Tuesday, April 28, 2015
To me, real Cloud and real Big Data start with using scalable PaaS OS, like Azure or AWS. If you got no PaaS, don't talk cloud and big data.
My first Azure bill, despite MSDN subscription was above $150. I run a 24/7 application server on a slow VM there, where majority of the cost comes from, but small experiments, like with the VPN for example, added $25 before I noticed that it's really expensive. That was unpleasant.
Now, I want to experiment with something other than what I can run on local Azure simulator (Tables, Blobs and Queues). I would like to play with ESB, API Management, DocumentDB and just about everything else, but I am really concerned about how much cost I am going to incur by using each part of the stack, especially if I forget to power everything down on Azure for a night. The point is, my impression is that simple poking around and learning Azure stuff is rife with unpleasant and costly surprises. All these risks and impediments combine into a single big turn off for a potential Azure developer.
With Azure lagging in adoption behind AWS, slapping down even dedicated fans like myself, means that Microsoft is very unlikely to ever catch up with AWS. "Developers! Developers! Developers!" indeed. I know it is possible to plan the cost ahead using complex Excel spreadsheet, and there is an almost-meaningless 30-day free trial (learn new enterprise OS in 30 days, really??), but all these impediments add up to one huge fogget-bout-it!
Here's what Microsoft could do to make it easy for me to learn Azure: create closed-off sand-box on Azure infrastructure, inaccessible from the outside, but make all Azure stack technologies and components available there for free to all MSDN subscribers. Let us play with and learn Azure for free, and charge us only when our wares is made available public. That would be a huge differentiator for Azure.
If you agree with the statement above, talk at Microsoft about this.

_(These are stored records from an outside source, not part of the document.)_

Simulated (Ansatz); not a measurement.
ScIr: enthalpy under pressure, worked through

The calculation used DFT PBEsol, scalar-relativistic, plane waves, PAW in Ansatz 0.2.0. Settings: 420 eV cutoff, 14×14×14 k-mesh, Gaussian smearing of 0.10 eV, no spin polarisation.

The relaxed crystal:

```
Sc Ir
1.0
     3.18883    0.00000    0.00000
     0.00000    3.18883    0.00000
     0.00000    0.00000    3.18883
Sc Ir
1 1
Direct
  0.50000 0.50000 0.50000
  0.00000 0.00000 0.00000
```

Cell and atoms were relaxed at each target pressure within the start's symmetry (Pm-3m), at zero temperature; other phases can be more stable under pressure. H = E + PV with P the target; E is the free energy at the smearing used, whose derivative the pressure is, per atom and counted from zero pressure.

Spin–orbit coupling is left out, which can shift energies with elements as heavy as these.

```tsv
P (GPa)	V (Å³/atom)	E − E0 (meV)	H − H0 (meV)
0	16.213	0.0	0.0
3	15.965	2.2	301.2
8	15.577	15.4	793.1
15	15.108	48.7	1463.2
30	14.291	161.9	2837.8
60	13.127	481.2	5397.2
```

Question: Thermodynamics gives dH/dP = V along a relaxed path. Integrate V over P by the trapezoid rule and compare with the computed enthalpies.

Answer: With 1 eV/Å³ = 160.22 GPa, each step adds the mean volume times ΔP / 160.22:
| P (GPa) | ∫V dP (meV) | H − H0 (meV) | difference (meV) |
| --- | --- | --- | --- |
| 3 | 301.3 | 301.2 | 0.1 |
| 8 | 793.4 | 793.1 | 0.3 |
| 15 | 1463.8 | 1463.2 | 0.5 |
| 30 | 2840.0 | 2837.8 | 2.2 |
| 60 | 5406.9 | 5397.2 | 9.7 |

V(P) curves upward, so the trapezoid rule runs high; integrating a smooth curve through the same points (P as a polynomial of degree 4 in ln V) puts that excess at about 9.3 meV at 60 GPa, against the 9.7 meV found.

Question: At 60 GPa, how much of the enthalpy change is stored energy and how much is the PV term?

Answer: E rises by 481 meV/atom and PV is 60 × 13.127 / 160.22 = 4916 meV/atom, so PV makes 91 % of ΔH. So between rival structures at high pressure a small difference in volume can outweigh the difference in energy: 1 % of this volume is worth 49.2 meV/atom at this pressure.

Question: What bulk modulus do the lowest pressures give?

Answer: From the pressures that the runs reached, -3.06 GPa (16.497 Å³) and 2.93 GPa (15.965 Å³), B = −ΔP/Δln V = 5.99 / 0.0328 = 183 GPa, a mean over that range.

But while Microsoft is ignoring us, I decided to do my part, in the upcoming weeks and months will do public service so to speak, and will pay out of my pocket for learning Azure, and will blog about my experience, including costs. I will tag those posts with "azure" and "paas". Follow this blog to take pleasure in my future misfortunes on the path of conquering Azure.
Monday, April 27, 2015
On a PC, hit F11 to put your browser to full-screen and then click on the picture to see it in the album.
|Rain in Wyoming
|Paris, of course
|Caminito, Buenos Aires
|Key Largo, FL
Sunday, April 26, 2015
Most programmers, myself included, are notoriously bad at estimating how long it will take to finish the job. So after much research I am ready to finally make the estimates very precise and scientific: whatever number programmer gives you, use The Vlad Law and multiply the estimate by PI. Not by 3 - that would be just a worthless guess. No, multiply it by 3.1415 - that's the objective truth, I tell ya!
Saturday, April 25, 2015
That struck me as very odd and made me think: in my day-to-day life even mid-level developers usually have decent grasp of what transactions are for and often don't need supervision in applying them, as long as we are talking about SQL programming or writing data access layer of business applications. But as soon as people leave database world, somehow even professional enterprise software integrators become completely unconcerned about transactions. That matched my experience of virtually every enterprise system I ever encountered having lots of garbage data in it, requiring lots of effort/money to cleanse data. But the conclusion was inescapable: by and large, as a practical matter, corporations are pretty comfortable with not having transactions guarding integrity of their data. As a matter of fact, companies don't care about their data consistency.
Now, my thinking went like this: if people voluntarily give up transactions without getting anything in return, what can be gained if transactions are avoided not by neglect, but instead, by design? Well, if we believe CAP theorem, letting go of data consistency should let us gain high availability and partition tolerance, which translates into high scalability. And, ladies and gentlemen, that's what "big data" management systems offer: high scalability and high availability if you can deal with eventual consistency of data. And since lots of companies are not even trying to achieve data consistency, switching to NoSQL-based "big data" platforms becomes a no-brainer.
Now, NoSQL and "big data" have becomes such an incredibly abused buzzwords, that I need to stop for a moment and state that, for example, MongoDB, in my opinion, although a very fast NoSQL data management system, is not necessarily a *bit data* system, because it was not designed to be one - it was built for speed and sacrificed parts of CAP to achieve high performance. Then let's look at Hadoop. No question that's a big data management system. But the main problem is that it's not for on-line data processing - it's strictly batch processing using map/reduce approach. And if you want to set up Hadoop cluster, it's a pretty expensive proposition.
All that said, I argue that first truly useful general-purpose big data on-line processing data management system was Amazon AWS DynamoDB. It has eventual consistency, no transactions, limited returned data set size, and other limitations, but it scales in a nearly linear manner. Then Microsoft came up with Azure Tables and now Document Database. Even though you may say that eventual consistency in not really what data online processing is, I say these systems latency is tolerable enough that these systems could be considered pseudo-online.
Now lets review the landscape again: transactions are abandoned, non-transactional highly-scalable data management systems are available as a part of PaaS stacks from Amazon and Microsoft, so... there is pretty much no reason to have your data processing strategy depend completely on ACID databases. Moreover, if we, developers, train ourselves to deal with more complex DAL tiers underpinned by Azure and AWS eventually-consistent big data engines, there is no real reason to use ACID databases as a default position, which is equal to "everyone, to the cloud!"